1

Hello a StackOverflow community!

I'm trying to create an inference model for a seq2seq (Encoded-Decoded) model with Attention. It's a definition of the inference model.

model = compile_model(tf.keras.models.load_model(constant.MODEL_PATH, compile=False))

encoder_input = model.input[0]
encoder_output, encoder_h, encoder_c = model.layers[1].output
encoder_state = [encoder_h, encoder_c]
encoder_model = tf.keras.Model(encoder_input, encoder_state)

decoder_input = model.input[1]
decoder = model.layers[3]
decoder_new_h = tf.keras.Input(shape=(n_units,), name='input_3')
decoder_new_c = tf.keras.Input(shape=(n_units,), name='input_4')
decoder_input_initial_state = [decoder_new_h, decoder_new_c]

decoder_output, decoder_h, decoder_c = decoder(decoder_input, initial_state=decoder_input_initial_state)
decoder_output_state = [decoder_h, decoder_c]
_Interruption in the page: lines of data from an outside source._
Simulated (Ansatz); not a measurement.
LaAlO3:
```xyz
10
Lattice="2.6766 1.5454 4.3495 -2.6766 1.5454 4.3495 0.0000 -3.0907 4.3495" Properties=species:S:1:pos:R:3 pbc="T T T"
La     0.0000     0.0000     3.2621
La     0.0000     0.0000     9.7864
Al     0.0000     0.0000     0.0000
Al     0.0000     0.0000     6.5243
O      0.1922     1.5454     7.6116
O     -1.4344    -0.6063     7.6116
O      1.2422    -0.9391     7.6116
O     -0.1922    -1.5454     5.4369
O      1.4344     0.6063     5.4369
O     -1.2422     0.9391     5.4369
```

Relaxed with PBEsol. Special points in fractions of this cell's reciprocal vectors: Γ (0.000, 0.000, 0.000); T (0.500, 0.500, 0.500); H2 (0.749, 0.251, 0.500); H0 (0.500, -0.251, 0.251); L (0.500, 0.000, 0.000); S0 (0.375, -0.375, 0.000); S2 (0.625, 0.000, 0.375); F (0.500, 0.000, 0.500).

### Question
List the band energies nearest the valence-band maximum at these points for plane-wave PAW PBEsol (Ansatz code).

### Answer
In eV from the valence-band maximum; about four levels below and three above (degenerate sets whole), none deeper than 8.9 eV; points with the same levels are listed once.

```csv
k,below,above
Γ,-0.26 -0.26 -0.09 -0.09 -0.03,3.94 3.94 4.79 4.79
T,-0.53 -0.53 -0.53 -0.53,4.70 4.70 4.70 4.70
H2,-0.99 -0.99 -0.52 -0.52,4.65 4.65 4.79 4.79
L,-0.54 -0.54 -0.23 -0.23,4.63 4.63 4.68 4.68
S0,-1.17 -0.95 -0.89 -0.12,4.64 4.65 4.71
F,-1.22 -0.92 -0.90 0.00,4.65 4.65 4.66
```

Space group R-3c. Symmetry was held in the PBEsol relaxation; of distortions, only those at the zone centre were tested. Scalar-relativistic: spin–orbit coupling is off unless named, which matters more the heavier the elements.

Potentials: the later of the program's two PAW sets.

# These lines cause an error
context = model.layers[4]([encoder_output, decoder_output])
decoder_combined_context = model.layers[5]([context, decoder_output])
output = model.layers[6](decoder_combined_context)
output = model.layers[7](output)
# end

decoder_model = tf.keras.Model([decoder_input] + decoder_input_initial_state, [output] + decoder_output_state)
return encoder_model, decoder_model

When I run this code the following error is coming.

ValueError: Graph disconnected: cannot obtain value for tensor Tensor("input_5:0", shape=(None, None, 20), dtype=float32) at layer "lstm_4". The following previous layers were accessed without issue: ['lstm_5']

If I exclude an attention block, the model will be form without any errors at all.

model = compile_model(tf.keras.models.load_model(constant.MODEL_PATH, compile=False))

encoder_input = model.input[0]
encoder_output, encoder_h, encoder_c = model.layers[1].output
encoder_state = [encoder_h, encoder_c]
encoder_model = tf.keras.Model(encoder_input, encoder_state)

decoder_input = model.input[1]
decoder = model.layers[3]
decoder_new_h = tf.keras.Input(shape=(n_units,), name='input_3')
decoder_new_c = tf.keras.Input(shape=(n_units,), name='input_4')
decoder_input_initial_state = [decoder_new_h, decoder_new_c]

decoder_output, decoder_h, decoder_c = decoder(decoder_input, initial_state=decoder_input_initial_state)
decoder_output_state = [decoder_h, decoder_c]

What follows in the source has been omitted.